Storing revisions of large files using ZFS snapshots

Tue May 31 20:42:43 UTC 2011

I'm currently looking at the option of using a FreeBSD server using ZFS to store offsite backups.

The primary backup product used (Veeam Backup & Replication) stores its backups in what's called reverse-incremental mode. Basically, this means storing backups as a huge VBK file (one for each job) containing a deduplicated and compressed dump of all the virtual machine files being backed up. The system will also store what are known as "reverse incrementals", i.e. anything it overwrites on a backup pass will be preserved in a file, similar to a traditional incremental backup, except in the other direction.

Since this product does not have any real solutions for offsite backup replication, after considering a few different options, I'm seriously considering using a combination of ZFS snapshots and rsync.

Basically what would happen is that every night after the backup completes, rsync would be run, synchronizing over the differences between the synthetic full backup from the previous day. Historic copies of the full backup images as synchronized by rsync would be kept using ZFS snapshots. After our retention window closes, I'd just nuke the oldest snapshots from the server.

We're talking about a file that's around 1 TB big or so even after the backup software does its own inline compression and deduplication (and is likely to grow bigger as our environment grows) which is kind of impractical to send in its entirety even over our current 100 Mbit/s leased line to our datacenter. 

First of all, will ZFS will do copy-on-write on a block level when it comes to snapshots, or is copy-on-write on ZFS snapshots done on a whole-file level? It would seem that block-level COW would be required for this to even have a chance of working. Please note that I'm not talking about deduplication in ZFS itself, but rather using snapshots as a means to perform a crude kind of deduplication.

Second, are there any other caveats that I'm likely to run into as I go down this path for storing backups?

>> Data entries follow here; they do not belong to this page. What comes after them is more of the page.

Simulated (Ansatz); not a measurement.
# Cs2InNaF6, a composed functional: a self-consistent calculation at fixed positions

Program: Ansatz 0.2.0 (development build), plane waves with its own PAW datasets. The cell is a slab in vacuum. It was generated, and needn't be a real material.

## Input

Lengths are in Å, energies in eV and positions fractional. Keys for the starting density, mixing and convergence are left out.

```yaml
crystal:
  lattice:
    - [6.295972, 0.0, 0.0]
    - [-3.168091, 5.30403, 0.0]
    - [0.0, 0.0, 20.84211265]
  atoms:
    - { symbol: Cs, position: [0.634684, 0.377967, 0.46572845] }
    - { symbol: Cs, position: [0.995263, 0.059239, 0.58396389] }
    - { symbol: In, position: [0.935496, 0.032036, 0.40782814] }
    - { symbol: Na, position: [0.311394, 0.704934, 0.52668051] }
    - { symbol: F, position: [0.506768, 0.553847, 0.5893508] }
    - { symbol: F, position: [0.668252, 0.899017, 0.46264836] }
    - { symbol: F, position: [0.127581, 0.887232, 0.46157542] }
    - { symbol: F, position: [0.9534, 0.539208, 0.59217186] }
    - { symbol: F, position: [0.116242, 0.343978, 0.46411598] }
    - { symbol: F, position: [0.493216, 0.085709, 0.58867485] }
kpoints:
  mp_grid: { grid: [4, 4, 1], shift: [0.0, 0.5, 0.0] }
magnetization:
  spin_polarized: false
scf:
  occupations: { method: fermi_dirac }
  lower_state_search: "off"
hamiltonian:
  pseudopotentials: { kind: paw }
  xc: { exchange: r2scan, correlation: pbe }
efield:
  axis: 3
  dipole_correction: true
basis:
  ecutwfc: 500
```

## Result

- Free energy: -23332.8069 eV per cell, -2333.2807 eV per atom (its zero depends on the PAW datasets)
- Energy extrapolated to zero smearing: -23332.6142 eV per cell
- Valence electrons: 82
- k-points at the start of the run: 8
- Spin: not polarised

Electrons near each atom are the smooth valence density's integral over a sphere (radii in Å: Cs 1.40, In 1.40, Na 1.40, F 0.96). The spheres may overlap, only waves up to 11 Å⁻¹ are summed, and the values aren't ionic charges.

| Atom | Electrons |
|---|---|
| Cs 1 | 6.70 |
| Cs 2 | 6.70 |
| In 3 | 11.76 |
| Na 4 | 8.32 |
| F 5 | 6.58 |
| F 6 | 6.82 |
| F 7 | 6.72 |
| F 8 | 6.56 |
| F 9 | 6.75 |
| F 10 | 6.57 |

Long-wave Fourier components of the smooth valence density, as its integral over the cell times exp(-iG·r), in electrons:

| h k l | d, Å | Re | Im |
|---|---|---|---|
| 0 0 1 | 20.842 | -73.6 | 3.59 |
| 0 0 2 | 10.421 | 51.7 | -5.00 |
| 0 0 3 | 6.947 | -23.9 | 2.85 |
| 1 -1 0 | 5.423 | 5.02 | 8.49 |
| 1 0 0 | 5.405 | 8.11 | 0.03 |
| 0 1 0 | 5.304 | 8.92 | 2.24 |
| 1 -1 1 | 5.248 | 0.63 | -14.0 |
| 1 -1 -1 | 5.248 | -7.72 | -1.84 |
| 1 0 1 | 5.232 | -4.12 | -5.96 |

Obviously, I'd prefer just trucking over plain old incremental backups, and doing a consolidation job off-site, but the backup software doesn't have any image management software that could consolidate a full backup plus its incrementals into a synthetic full backup. It'll only do it as part of a backup job. Grmbl. But then I wouldn't get to play with the idea of actually storing full backup images for every restore point using filesystem level snapshots. :)